Prof. Dr. Alexander Heinlein (TU Delft) will present on Wednesday 11. Jan. 2023 at 2pm in PWR 57, 8.122 a lecture IN PERSON (no Webex) on "Neural networks with physical constraints, domain decomposition-based training strategies, and model order reduction"

Abstract: Scientific machine learning (SciML) is a rapidly evolving field of research that combines techniques from scientific computing and machine learning. One major branch of SciML is the approximation of the solutions of partial differential equations (PDEs) using machine learning models and, in particular, neural networks. The network models be can trained in a data-driven or physics-informed way, that is, using reference data (from simulations or measurements) or a loss function based on the PDE, respectively. In this talk, two approaches for approximating the solutions of PDEs using neural networks are discussed: physics-informed neural networks (PINNs) and surrogate models based on convolutional neural networks (CNNs).

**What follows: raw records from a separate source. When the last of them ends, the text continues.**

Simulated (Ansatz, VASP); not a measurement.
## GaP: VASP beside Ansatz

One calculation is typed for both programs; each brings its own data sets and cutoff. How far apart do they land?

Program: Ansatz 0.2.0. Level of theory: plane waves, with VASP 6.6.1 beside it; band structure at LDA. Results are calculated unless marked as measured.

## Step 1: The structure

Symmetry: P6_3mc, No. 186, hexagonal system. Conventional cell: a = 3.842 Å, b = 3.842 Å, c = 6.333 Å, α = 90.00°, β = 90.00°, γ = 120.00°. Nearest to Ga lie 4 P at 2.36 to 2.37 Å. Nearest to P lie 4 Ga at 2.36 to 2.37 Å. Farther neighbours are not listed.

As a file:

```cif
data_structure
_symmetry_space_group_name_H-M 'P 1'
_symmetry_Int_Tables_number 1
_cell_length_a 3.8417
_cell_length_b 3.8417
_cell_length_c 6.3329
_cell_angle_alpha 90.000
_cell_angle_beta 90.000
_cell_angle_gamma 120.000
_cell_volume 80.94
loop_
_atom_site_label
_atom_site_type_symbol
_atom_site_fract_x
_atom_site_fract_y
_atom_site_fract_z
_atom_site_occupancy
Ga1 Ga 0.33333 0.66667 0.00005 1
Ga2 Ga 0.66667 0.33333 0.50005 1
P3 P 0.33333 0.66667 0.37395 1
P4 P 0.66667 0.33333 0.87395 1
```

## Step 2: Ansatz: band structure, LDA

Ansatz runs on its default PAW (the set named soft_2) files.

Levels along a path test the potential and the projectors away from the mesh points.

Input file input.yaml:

In PINNs, simple feedforward neural networks are employed to discretize the PDEs, and a single network is trained to approximate the solution of one specific boundary value problem. The loss function may include a combination of reference data and the residual of the PDE. Challenging applications, such as multiscale problems, require the use of neural networks with high capacity, and the training of the models is often not robust and may take large iteration counts. Therefore, domain decomposition-based training strategies improving the training performance using the finite basis physics-informed neural network (FBPINN) approach will be discussed.

In the second part of the talk, surrogate models for computational fluid dynamics (CFD) simulations based on CNNs are discussed. In particular, the network is trained to approximate a solution operator, taking a representation of the geometry as input and the solution field(s) as output. In contrast to the classical PINN approach and similar to other operator learning approaches, a single network is therefore trained to approximate a variety of boundary value problems. This makes the surrogate modeling approach potentially very efficient. As in the PINN approach, data as well as physics may be used in the loss function for training the network.